Flores shakes off Bali’s shadow
Of course, you will be forgiven if you wish to spend most of your waking hours underwater. After all, if the snorkelling around Flores can be sublime -- and it can -- then the diving is best described as a raw, life-affirming adventure. Currents are strong, which keeps the water nutritious, the reef alive and lures big pelagic fish. With luck and good timing you are likely to see schooling reef sharks and manta rays, the occasional dolphin pod, and thousands of colourful fish swirling and flaring like fireworks. Wicked Diving offers wonderful three-day or six-day live aboard packages, Divine Diving runs excellent day trips to the national park from Labuanbajo, and the new Komodo Resort Diving Club on Pulau Sebayur allows you to dine and sleep amid barefoot luxury on a private island (just outside the park boundaries) an hour by boat from Labuanbajo and fifteen minutes from the national park, and thoroughly explore the park above and below the surface.
Old world charm
Next, leave the coast behind and head inland to explore traditional villages that have barely changed over the last few centuries. There are still buffalo sacrifices on wedding days and funerals, and you will see horns displayed outside thatched, traditional wooden bungalows as a show of status and wealth.
The market towns of Ruteng, in the mountains of western Flores, and Bajawa, a mountain town close to the island’s centre, are the main gateways to these indigenous communities. If you are willing to take the time and hike through the jungled steeps, you can overnight in the thatched conical homes of the isolated Wae Rebo people. The splendid hike and unique architecture is enough of a reward, but you will also be treated to traditional music and dance, as well as a demonstration of ikat, local weaving and dying practices to make tapestries.
There are more vehicle-accessible villages around Bajawa; Bena, on the flank of the 2,245m high Gunung Inerie volcano is one of the most interesting, with stunning megaliths and a community of thatched roof houses lined up in two rows along a ridge. In between are totem-like ngadhu (dedicated to male ancestors) and house-like bhaga structures (dedicated to female ancestors) smeared with sacrificial blood. The best way to explore these remote villages is to book with Manumadi Tour and Travel.
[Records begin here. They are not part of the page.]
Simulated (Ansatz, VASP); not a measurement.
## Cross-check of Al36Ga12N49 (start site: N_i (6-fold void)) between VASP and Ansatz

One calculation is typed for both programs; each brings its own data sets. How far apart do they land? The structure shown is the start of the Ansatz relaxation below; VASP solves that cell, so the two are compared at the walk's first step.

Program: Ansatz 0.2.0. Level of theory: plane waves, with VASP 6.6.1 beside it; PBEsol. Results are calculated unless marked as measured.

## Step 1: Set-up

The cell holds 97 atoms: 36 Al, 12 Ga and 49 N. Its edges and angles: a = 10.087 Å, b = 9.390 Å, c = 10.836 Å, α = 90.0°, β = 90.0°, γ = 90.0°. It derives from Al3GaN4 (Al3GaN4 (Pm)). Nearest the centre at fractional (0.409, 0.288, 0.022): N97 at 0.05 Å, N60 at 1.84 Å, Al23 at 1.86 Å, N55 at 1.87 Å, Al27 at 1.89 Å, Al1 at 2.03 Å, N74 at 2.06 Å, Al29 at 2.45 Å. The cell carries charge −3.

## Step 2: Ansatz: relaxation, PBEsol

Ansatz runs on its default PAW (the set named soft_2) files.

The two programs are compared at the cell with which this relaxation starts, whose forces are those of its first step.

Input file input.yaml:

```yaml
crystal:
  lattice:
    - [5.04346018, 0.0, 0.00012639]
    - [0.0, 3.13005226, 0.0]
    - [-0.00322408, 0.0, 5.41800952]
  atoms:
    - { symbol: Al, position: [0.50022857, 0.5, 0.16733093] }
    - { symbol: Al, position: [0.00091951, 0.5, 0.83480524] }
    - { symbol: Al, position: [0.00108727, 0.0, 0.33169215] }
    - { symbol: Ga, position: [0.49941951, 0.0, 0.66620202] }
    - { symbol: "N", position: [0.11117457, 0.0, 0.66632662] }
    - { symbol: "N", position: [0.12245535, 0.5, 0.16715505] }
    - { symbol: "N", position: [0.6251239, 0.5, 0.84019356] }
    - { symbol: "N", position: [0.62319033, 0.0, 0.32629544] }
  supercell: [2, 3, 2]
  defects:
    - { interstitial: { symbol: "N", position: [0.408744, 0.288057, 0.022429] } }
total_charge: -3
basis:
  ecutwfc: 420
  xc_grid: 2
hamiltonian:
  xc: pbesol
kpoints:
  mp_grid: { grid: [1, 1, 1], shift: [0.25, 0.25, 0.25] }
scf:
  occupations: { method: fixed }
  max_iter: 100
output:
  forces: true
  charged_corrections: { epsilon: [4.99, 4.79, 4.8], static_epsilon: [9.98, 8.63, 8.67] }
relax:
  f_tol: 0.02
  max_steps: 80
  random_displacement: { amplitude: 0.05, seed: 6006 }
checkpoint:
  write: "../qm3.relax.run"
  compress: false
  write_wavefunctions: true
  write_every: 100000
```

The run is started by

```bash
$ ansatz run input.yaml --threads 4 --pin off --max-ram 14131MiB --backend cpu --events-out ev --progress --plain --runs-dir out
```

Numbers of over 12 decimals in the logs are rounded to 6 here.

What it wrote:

No Flores trip is complete without a steaming cup of ginger coffee and a glorious sunrise over Kelimutu crater, where you will find the tri-colour lakes just east of the island’s centre point, looming above the village of Moni. Check into the plush Kelimutu Ecolodge -- but expect an early wake-up call. Ever since locals led Dutch settlers here in the early 17th Century, sightseers have made the sunrise trek to the chameleonic volcanic lakes that are so densely colourful they seem as thick as paint. It is thought that dissolving minerals, a process that can accelerate in the rainy season, accounts for the shifting colour scheme. One of the lakes never changes from turquoise, but the other two blush yellow, orange, red and brown, depending upon the time of year. The summit’s moonscape gives Kelimutu an ethereal atmosphere, especially when clouds billow across the craters and sun shafts burn luminescent pinpoints on the water’s surface. Kelimutu is sacred to local people, and legend has it that the souls of the dead ascend to these lakes, suggesting that they may be a portal to eternity.